Sansa’s having nightmares of her near-rape, except this time she winds up getting stabbed. When she wakes she finds blood on her legs and on the sheets and completely freaks out, grabbing a knife from a nearby table and trying to slice the bloody bit right out of her bed. Shay comes in and tries to tell her it’s ok, but Sansa sobs that if the queen knows she’s ready to get pregnant, she’ll be married off right quick. Shay gets it immediately and they go to flip over the mattress, but another handmaiden arrives, sees the bloody spot, and hurries off to tell Cersei. Shay catches up with her, holds a knife to her throat, and fiercely tells her to keep her mouth shut. The woman nods and Shay returns to Sansa’s, where she finds the girl weeping and the Hound standing over her.

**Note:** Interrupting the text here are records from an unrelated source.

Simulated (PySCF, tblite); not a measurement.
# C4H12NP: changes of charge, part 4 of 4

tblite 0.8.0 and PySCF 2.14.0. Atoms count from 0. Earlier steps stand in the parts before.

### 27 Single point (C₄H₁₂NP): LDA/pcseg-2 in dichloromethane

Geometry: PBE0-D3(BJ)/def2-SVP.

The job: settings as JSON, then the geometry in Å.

So, Cersei knows and quickly summons Sansa for some girl talk. She’s fairly gentle with her, asking her if she knows what this means. Sansa knows she’s now ready to have kids, physically, if not in any other way. Cersei tells her that bringing little princes and princesses into the world is the greatest honor a queen can have. And then she paints a pretty awful picture of childbirth and royal marriage by talking about the birth of Joffrey (took a day and a half, apparently) and how Robert would just take off and go hunting whenever her time was near. She gets increasingly bitter the more she talks about it. But Jaime was always there, unsurprisingly. Cersei knows Sansa will probably never love her husband, but she’ll love her children. She warns her, though, that the more people she loves the weaker she’ll be. She should love no one but her children, and even then, it’s only because a mother can’t help it.
Jaime’s now got company in his cage and is trying to figure out exactly how he’s related to the younger man. Alton reminds Jaime that he squired for him once, and after some mental prodding, Jaime remembers. Alton excitedly recalls every detail of the day, because it was the best day of his life. Jaime bonds by describing his own experience filling in as a warrior’s squire on short notice.
Jaime comments that he’s not well suited to prison and draws Alton closer to discuss escape. He tells Alton he only has to do one thing: die. And then he grabs his cousin and beats him to death with his chains. What a charmer Jaime is. The guard who was supposed to be looking after them comes running and stupidly leaves the gate open to check on Alton. Jaime strangles him from behind, steals his keys, and gets out of there. Worst. Guard. Ever.
Jorah pays a visit to the Strange Masked Lady from the garden party, whom he suspects of stealing or knowing who stole the dragons. She realizes he wants to please Daenerys because he loves her, and asks if he’ll ever betray her again. Never, he tells her. SML tells him the thief he seeks is with her now.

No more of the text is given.